Ullman’s Puzzle

December 7, 2010

This puzzle is due to Jeffrey Ullman:

Given a list of n real numbers, a real number t, and an integer k, determine if there exists a k-element subset of the original list of n real numbers that is less than t.

For instance, given the list of 25 real numbers 18.1, 55.1, 91.2, 74.6, 73.0, 85.9, 73.9, 81.4, 87.1, 49.3, 88.8, 5.7, 26.3, 7.1, 58.2, 31.7, 5.8, 76.9, 16.5, 8.1, 48.3, 6.8, 92.4, 83.0, 19.6, t = 98.2 and k = 3, the 3-element subset 31.7, 16.5 and 19.6 sums to 67.8, which is less than 98.2, so the result is true.

This is a puzzle, so you’re not allowed to look at the suggested solution until you have your own solution.
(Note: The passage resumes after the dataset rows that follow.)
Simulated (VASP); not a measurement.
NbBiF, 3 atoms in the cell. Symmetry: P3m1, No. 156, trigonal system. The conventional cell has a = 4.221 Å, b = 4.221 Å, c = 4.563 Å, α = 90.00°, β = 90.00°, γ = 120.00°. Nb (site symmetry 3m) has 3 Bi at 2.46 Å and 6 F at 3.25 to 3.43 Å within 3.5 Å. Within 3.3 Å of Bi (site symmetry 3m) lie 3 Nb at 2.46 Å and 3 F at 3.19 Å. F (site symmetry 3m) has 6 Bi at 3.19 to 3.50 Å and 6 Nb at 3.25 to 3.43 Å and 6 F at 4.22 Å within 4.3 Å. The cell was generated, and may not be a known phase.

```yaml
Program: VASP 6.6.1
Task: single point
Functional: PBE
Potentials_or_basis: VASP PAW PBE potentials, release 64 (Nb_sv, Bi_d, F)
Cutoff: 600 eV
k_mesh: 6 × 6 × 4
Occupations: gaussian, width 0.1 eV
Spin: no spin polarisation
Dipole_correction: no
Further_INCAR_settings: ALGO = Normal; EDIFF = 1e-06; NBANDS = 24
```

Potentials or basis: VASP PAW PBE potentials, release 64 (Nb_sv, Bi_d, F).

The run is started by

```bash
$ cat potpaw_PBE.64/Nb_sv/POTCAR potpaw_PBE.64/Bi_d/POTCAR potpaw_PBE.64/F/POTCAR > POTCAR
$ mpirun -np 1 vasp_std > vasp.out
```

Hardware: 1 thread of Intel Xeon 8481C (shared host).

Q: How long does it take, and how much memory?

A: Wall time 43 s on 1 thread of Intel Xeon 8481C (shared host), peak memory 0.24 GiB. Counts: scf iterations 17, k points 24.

Your task is to write a function that makes that determination. When you are finished, you are welcome to read or run a suggested solution, or to post your own solution or discuss the exercise in the comments below.

About these ads

Pages: 1 2

21 Responses to “Ullman’s Puzzle”

  1. My Haskell solution (see http://bonsaicode.wordpress.com/2010/12/07/programming-praxis-ullman%E2%80%99s-puzzle/ for a version with comments):

    import Data.List
    
    ullman :: (Num a, Ord a) => a -> Int -> [a] -> Bool
    ullman t k = any (\s -> length s == k && sum s < t) . subsequences
    
    ullman2 :: (Ord a, Num a) => a -> Int -> [a] -> Bool
    ullman2 t k = (< t) . sum . take k . sort
    
  2. Graham said

    My O(n log n) solution is similar to the one given. I did keep one quick check in that’s not
    strictly necessary, though: if k times the first (smallest) element is bigger than t, then we
    needn’t bother adding things up. This is a remnant from when I first started working on the
    problem. I was trying to find things that would reduce the amount of work needed in
    O(n log n) time or less before I came upon the final answer. Since it’s a quick check for small
    first values, I’ve kept it in.

    def ullman(L, t, k):
        L.sort()
        if k * L[0] > t:
            return False
        elif sum(L[:k]) < t:
            return True
        else:
            return False
    
  3. Lautaro Pecile said
    import itertools
    def ullmans_puzzle(lst, t, k):
        for sublist in itertools.combinations(lst, k):
            if sum(sublist) < t:
                return True
        return False
    
  4. My Ocaml commented solution: http://www.gleocadie.net/?p=444&lang=en

    let powerset s =
      let fu x l = List.map (fun y -> x::y) l in
      let rec powerset' = function
      | [] -> [[]]
      | h::t -> let pt = powerset' t in
                pt @ (fu h pt)
    in
      powerset' s
    ;;
    
    let sum = fold_left (+.) 0.;;
     
    let ullmann s t k =
      exists (fun x -> length x == k && t > sum x) (powerset s);;
    
  5. F. Carr said
    import heapq
    def ullman(xs, t, k):
        return sum(heapq.nsmallest(k, xs) <= t)
    

    This is O(n lg(k)) instead of O(n lg(n)).

  6. Veer said

    Here’s my try , not sure if it is right way to do
    Also have not checked if it is correct (will do that later).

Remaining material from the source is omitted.